‘The speed of light’ is a byword for the extremes of rapidity: nothing travels faster than light. But Chris Phillips of Imperial College in London and co-workers have found a new way to apply the brakes to light.
As Phillips explained at the Institute of Physics Condensed Matter and Materials Physics conference, at the University of Exeter, he and his colleagues have shown that light passing through a sandwich of wafer-thin films of semiconductors can be slowed to less than 1/40th of its speed in empty space. And the researchers think that ultimately their semiconductor sandwiches could bring light to a complete standstill.

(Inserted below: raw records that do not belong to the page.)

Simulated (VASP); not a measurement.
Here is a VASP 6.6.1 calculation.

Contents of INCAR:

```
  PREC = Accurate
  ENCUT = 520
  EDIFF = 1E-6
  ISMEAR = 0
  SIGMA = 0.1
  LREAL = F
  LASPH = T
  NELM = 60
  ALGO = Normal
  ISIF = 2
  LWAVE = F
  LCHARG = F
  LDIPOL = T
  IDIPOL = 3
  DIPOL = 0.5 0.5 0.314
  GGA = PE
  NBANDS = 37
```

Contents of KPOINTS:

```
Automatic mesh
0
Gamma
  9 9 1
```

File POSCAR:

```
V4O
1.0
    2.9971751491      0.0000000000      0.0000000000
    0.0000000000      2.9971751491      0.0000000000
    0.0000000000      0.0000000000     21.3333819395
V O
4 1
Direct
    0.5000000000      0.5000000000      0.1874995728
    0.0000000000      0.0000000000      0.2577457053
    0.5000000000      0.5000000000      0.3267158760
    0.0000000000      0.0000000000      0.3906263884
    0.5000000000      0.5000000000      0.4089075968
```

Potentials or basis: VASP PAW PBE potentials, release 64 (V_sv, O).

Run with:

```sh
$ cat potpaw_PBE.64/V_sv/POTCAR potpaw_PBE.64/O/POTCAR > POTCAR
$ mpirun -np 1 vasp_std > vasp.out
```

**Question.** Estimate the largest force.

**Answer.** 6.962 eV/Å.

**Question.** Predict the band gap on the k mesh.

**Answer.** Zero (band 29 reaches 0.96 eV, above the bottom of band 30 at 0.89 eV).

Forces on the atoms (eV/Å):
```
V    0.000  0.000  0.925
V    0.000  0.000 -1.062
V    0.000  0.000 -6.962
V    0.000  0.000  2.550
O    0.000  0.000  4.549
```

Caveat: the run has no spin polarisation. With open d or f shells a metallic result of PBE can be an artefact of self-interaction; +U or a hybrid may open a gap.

This kind of manipulation of the speed of light could be useful in schemes for processing information in the form of light pulses, rather than the electrical currents of conventional silicon-chip electronics.
So-called optical information technology is already the standard means of transmitting information over large distances, by sending light down optical fibres; but if signals encoded in light particles (photons) can also be shunted around ‘photonic circuits’, equivalent to today’s microelectronic circuits, that might make information technologies faster and more powerful.
Controlling the speed of light in such circuits could provide a way of synchronising the signals, and even of storing information in ‘frozen photons’. Devices that manipulate photons could also be used to create super-powerful quantum computers, which use the laws of quantum physics to perform calculations much more efficiently than today’s supercomputers.
Making ‘slow light’ has been done before. It was first achieved in exotic materials: ultracold gases of metal atoms, cooled to within a whisper of absolute zero. Subsequently, researchers figured out how to use lasers to ‘tune’ the light-transmitting properties of solid, crystalline materials such as ruby so that a light beam passing through gets slowed down by its interactions with the atoms of the crystal.
Now Phillips and colleagues have found how to make ‘designer’ slow-light materials from the kind of semiconductors routinely used by microelectronic engineers. Light generally propagates through a material by bouncing between its atoms: each photon, a packet of oscillating electrical and magnetic fields, interacts with the electrons in the atoms in a way that is described by quantum theory. Exotic ‘quantum optical’ effects such as slow light can be created by using laser beams to alter the atoms’ electronic states and thus to tamper with their interactions with photons, in effect making the photons dally longer with each interaction.
In a slab of semiconducting material such as silicon, the electronic states are too smeared out to permit this kind of fine-tuning. But in very narrow films of semiconductor, just a few nanometres (millionths of a millemetre) thick, the electronic states are more sharply defined, and they can be adjusted by altering the film’s thickness. Such thin slices are called quantum wells, and in effect they act like ‘artificial atoms’.
Phillips and colleagues have shown that stacks of quantum wells made from the semiconductors indium gallium arsenide and aluminium indium arsenide have electronic states that can be tailored to manifest quantum-optical phenomena such as slow light. The layered films also display an unusual effect called ‘gain without inversion’, which enables a light signal to be amplified – the basic requirement for generating laser light – without first having to create the preponderance of high-energy electronic states required in conventional lasers.